I am trying to implement Variable Elimination algorithm using Pandas. If anyone is familiar with the sum-out step, given a table where a, b, c are variables (not necessarily boolean-valued) and f is some function (factor) given the values of these variables.
a b c f
0 True True True 0.015
1 True True False 0.035
2 True False True 0.270
3 True False False 0.180
4 False True True 0.030
5 False True False 0.070
6 False False True 0.240
7 False False False 0.160
I want to sum f
s of all rows where (a,c)=(T,T)
, also f
s of all rows where (a,c)=(T,F)
, (F,T)
, (F,F)
. The result looks like
a c f
0 True True 0.285
1 True False 0.215
2 False True 0.27
3 False False 0.23
Hence the name "sum-out (b
)".
The closest I can get is using pd.pivot_table(df, index=df.index.values, columns=['a', 'c'], values='f', aggfunc=np.sum, fill_value=0).sum()
which returns
a c
False False xxx
True xxx
True False xxx
True xxx
Another unstack
can give us
c False True
a
False xxx xxx
True xxx xxx
which is still not what I want.
Note that I can have arbitrarily many variables, and arbitrarily many variables to sum-out (or to keep). So though in this case I can do pd.pivot_table(df, index=<some of the var left, e.g. a>, columns=<other var left, e.g. c>, values='f', aggfunc=np.sum)
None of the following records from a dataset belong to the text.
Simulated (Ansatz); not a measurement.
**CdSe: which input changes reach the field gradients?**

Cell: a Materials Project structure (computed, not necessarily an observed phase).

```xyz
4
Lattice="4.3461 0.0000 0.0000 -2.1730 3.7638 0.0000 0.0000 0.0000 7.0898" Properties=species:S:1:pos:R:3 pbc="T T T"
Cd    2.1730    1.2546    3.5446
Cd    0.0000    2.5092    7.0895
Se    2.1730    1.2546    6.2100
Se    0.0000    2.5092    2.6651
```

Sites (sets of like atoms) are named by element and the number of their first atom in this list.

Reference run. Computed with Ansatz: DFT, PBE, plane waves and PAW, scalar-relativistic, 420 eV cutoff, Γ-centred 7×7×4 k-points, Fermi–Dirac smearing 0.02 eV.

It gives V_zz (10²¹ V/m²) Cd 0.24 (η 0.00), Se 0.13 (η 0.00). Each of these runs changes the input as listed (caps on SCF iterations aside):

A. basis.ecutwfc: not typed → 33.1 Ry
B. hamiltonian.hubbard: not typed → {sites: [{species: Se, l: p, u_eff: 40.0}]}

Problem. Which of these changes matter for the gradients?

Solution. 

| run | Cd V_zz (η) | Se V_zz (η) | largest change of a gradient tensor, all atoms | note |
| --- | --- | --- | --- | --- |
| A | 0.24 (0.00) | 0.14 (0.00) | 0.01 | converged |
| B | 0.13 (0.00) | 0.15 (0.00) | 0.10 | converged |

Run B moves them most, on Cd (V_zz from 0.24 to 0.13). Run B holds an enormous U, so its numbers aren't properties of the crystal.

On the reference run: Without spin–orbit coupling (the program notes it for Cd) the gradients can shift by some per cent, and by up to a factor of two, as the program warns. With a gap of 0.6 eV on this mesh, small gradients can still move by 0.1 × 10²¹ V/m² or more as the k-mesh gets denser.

to get the same result, in other cases there may be only one variable left, or too many.
The variables may not be boolean type, but they should have finite & discrete domains.
Also note that my index here are only dummy meaningless index. By "keeping original index" I mean just leave them dummy, but somehow only aggregate along axis=0
.
In addition, it is also OK if anyone can propose a better multi-dimensional-array like data structure to do the job.
You can use groupby and agg functions like this.
df.groupby(['a','c'])['f'].agg('sum').reset_index()